First, there's a couple of things you're not doing which I think you should: you should provide a comment describing what this program does, and you should validate your inputs.
That is, give a banner like:
/* Given inputs L, R, and K, print the Kth element of the sequence of integers made up of all positive multiples of L and/or R, in ascending order. */
And validate the inputs with an assert, an error message, or just by swapping L and R if they're not in order. Also, ensure the numbers are positive.
Another approach
With that said, I'd like to encourage you to think about the problem a different way: assuming that L < R, what happens when you add a multiple of R in the sequence?

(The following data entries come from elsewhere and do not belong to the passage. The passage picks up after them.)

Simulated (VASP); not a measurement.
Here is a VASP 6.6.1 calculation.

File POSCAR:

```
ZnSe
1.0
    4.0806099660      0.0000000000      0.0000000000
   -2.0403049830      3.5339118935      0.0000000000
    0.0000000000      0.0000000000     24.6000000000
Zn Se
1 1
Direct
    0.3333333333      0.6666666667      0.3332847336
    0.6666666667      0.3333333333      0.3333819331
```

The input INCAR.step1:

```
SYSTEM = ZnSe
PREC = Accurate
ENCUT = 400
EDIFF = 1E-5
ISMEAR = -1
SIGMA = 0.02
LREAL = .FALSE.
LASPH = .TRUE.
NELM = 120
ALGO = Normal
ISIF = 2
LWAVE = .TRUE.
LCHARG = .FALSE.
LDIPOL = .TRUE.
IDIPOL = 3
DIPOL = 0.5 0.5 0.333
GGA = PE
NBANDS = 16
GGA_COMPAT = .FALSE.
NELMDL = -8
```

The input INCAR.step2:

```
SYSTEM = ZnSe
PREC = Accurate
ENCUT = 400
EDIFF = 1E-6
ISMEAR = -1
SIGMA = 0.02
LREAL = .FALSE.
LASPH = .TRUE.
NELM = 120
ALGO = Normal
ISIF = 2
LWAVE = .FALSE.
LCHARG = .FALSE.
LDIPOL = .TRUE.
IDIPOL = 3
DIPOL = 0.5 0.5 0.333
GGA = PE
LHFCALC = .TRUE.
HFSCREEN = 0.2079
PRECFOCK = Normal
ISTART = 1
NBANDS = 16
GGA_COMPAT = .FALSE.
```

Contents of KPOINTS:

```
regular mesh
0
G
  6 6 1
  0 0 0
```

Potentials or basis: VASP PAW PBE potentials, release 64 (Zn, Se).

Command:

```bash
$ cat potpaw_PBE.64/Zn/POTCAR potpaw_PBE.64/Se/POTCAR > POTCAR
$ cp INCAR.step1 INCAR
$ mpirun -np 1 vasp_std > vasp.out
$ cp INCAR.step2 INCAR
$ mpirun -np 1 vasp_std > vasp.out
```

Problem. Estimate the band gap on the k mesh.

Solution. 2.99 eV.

Let's use 5 and 11 instead of 2 and 3, because they have a bunch of problems and they produce numbers that are all fairly distinct when you divide them. (They're a better example than 2 and 3, or 3 and 7 which were the first two examples I tried. ;-)
If you have L=5, R=11, K=10, consider adding a multiple of R to the sequence:
sequence = {} // empty sequence add a multiple of R // R is 11, remember sequence = {5, 10, 11}
We'll call that a "block". Adding a "block" adds all the numbers up to the next multiple of R.
Each multiple of 11 brings with it 11/5 = 2+1/5 multiples of 5, because 11/5 == 2+1/5. But when the fractions finally add up to a whole number, it won't count! That's when the multiple of 11 will also be a multiple of 5 (55, 110, 165, etc.) and the numbers aren't added to the sequence more than once. So really, adding a multiple of 11 to the sequence adds 1 (the multiple of 11) plus floor(11/5) == 2 multiples of 5 to the sequence.
In general, adding a "block" -- that is, adding one multiple of R -- to the sequence adds 1 + floor(R/L) numbers to the sequence. We'll call that the "block size" or blocksize.
blocksize = 1 + int(R/L);
We can use this in reverse: If K=10, as above, then K/blocksize == K/3 == 3 (remainder 1). So the 10th value in the sequence would be 3 blocks plus one non-block number. That is:
sequence = { /*block 1*/ 5, 10,11, /*block 2*/ 15,20,22, /*block 3*/ 25,30,33, /*block 4*/ 35, // <-- K=10th number 40,44, /*block 5*/ 45,50,55, /*block 6*/ 60,65,66, }
The only tricky part will be finding the fractional-block numbers, since you can't just add 5 to 33.
This leaves us with two cases: the cases where K is a multiple of the block size, and cases where there is a remainder.
If K is a multiple of the block size, then the result is simply
R * (K/blocksize)
For the 9th number in the sequence, we'd have K/blocksize == 3, and R * 3 == 33, as shown above.
If K is not a multiple of the block size, we have to find a multiple of L that is less than or equal to the highest number in the previous block, then add L * remainder(K/blocksize) to it.
So if K=10, as above, we look for the multiple of L (5) that is less than or equal to the highest number in block 3. 3 * R == 33, so we'd use 30, then add remainder(10/3) == 1 multiple of 5: 30 + 1*5 = 35.
Similarly, if K=17, we would find the highest multiple of 5 less than or equal to 55, which of course is 55. Then we'd add remainder(17/3) == 2 multiples of L, or 2 * 5, to get 65.
The upshot of this is that you can find your result directly, with just a few integer operations, no looping required.